What does that mean for drivers? As mentioned, the ID.Buzz is going to be an all-electric vehicle. It will be built on the Modular Electric Drive (MEB) platform currently shared by the ID.4 and the Audi e-tron. The European versions include a 77-kWh battery, which we’ve been told will be larger in the American version. The range is anticipated to be a minimum of 260 miles per full charge, and the DC fast-charger option is alleged to be able to take the battery level from 5% to 80% in just 30 minutes.
Furthermore, the ID.Buzz includes an array of technology that would simultaneously mesmerize and appall the counterculture of yore. Your vehicle infotainment system uses your choice of a 10” or 12” touchscreen display with a 10” digital gauge cluster. You can also add the ID.Light feature, which is a windshield-sized display across the driver’s field of vision. This screen provides information regarding navigational changes or potential obstacles, with color-coded positional lights that notify the driver about what the danger is and where it’s located.
Want to adjust the mood? Just make some choices with the standard 10-color ambient lighting or the optional 30-color version. It has preconfigured lighting profiles, if you can’t make up your mind.
While the original bus did its best with 25 horsepower, the new iteration provides a much more modern 201 horsepower, and a proposed all-wheel drive version tops that at 295 horsepower. It also goes much faster than the original 55 miles per hour top out. And yes, the two-tone paint job appears to be in the cards, as well.
As far as more details, or exactly how the American public is bound to receive this all-new piece of nostalgia, we’ll simply have to wait for the release date. Given that many “Van Lifers” still use and cherish their original Microbuses, it’s pretty clear that many won’t find the new, electric version a direct replacement for their beloved home on wheels.
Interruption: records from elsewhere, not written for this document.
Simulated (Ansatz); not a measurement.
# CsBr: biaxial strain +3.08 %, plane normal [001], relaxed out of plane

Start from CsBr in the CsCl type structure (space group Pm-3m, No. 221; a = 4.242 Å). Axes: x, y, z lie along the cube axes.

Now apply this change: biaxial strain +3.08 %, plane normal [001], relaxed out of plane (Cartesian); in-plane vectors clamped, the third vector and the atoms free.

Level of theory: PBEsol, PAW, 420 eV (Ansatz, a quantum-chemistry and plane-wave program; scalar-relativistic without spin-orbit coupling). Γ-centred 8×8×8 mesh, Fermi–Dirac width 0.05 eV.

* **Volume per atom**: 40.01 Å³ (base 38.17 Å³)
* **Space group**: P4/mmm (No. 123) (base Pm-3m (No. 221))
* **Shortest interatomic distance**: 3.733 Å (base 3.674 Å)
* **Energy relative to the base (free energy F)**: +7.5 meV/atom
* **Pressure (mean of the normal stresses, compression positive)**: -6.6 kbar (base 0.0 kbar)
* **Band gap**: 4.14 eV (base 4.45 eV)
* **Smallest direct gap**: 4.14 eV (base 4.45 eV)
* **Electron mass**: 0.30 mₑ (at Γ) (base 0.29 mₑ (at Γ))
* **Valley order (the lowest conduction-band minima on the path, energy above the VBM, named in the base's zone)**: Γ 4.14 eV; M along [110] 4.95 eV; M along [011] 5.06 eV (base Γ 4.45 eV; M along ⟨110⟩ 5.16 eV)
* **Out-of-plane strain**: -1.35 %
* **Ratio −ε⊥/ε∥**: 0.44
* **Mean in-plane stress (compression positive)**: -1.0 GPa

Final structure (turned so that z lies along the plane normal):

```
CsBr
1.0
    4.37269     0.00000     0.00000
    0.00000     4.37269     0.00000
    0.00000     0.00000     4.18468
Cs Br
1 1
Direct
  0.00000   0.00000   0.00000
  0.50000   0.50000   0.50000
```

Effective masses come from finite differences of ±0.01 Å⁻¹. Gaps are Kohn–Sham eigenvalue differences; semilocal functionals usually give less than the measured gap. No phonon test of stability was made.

However, given the current appetite for more electric vehicles that can provide greater adventure in the face of rising gasoline prices, it’s not a big leap of the imagination to think that many drivers will appreciate what the ID.Buzz has to offer. Plus, several generations have “grown up” between the last Vanagon and today. Maybe it’s time for a new counterculture to have a new symbol of their freedom. Maybe it really is time for the ID.Buzz.